Saturday, January 23, 2016

Federal Occupation Breeds Resentment



I’m not a fan of comprehensive histories.  They’re usually too broad in scope, prone to the author’s biases and rarely provide insight into regional aspects that pertains to the subject at hand.  The War of Northern Aggression and occupation is a perfect example of how history can be politicized and distorted.  The American Civil War is probably the most bastardized epoch in our relatively short existence.


Judkin Browning’s, Shifting Loyalties is a welcomed example of a microstudy that focuses on two eastern counties – Carteret and Craven –  in North Carolina that fell under Union occupation for most of the war.  Sympathizers to the Southern cause fled, except those who couldn’t afford to, and pro-unionist who welcomed the Yankee invaders.
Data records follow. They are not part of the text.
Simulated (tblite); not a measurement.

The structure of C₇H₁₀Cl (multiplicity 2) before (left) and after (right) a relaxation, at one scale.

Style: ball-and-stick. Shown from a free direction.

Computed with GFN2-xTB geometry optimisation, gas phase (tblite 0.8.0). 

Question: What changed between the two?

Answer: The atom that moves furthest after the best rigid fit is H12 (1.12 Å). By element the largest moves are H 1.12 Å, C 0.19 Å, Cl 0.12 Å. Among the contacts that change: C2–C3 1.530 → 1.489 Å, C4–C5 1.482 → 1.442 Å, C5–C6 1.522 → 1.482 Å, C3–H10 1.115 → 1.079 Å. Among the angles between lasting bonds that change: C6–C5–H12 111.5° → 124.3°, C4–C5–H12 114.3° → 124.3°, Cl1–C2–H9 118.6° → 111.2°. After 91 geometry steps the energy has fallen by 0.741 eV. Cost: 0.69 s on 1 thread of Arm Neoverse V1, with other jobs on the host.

Shifting Loyalties documents Southerners’ attitude towards a foreign military occupation, an invasion of Yankee do-gooders and thousands of contraband slaves that sought sanctuary behind Union lines.  By the end of the war, even pro-unionist resented their Yankee masters’ superiority complex and their meddlesome social engineering and when the Yankees finally left, collaborators would be ostracized or run out of town.






Today’s Americans can identify with certain aspects of a federal occupation.  Westerners are subjected to capricious bureaucrats who forsake personal property rights and laws for their version of the greater good which usually means what’s best for their agency.  This same kind of attitude happened in New Bern when soldiers stole, damaged property and assaulted citizens against direct orders with impunity. 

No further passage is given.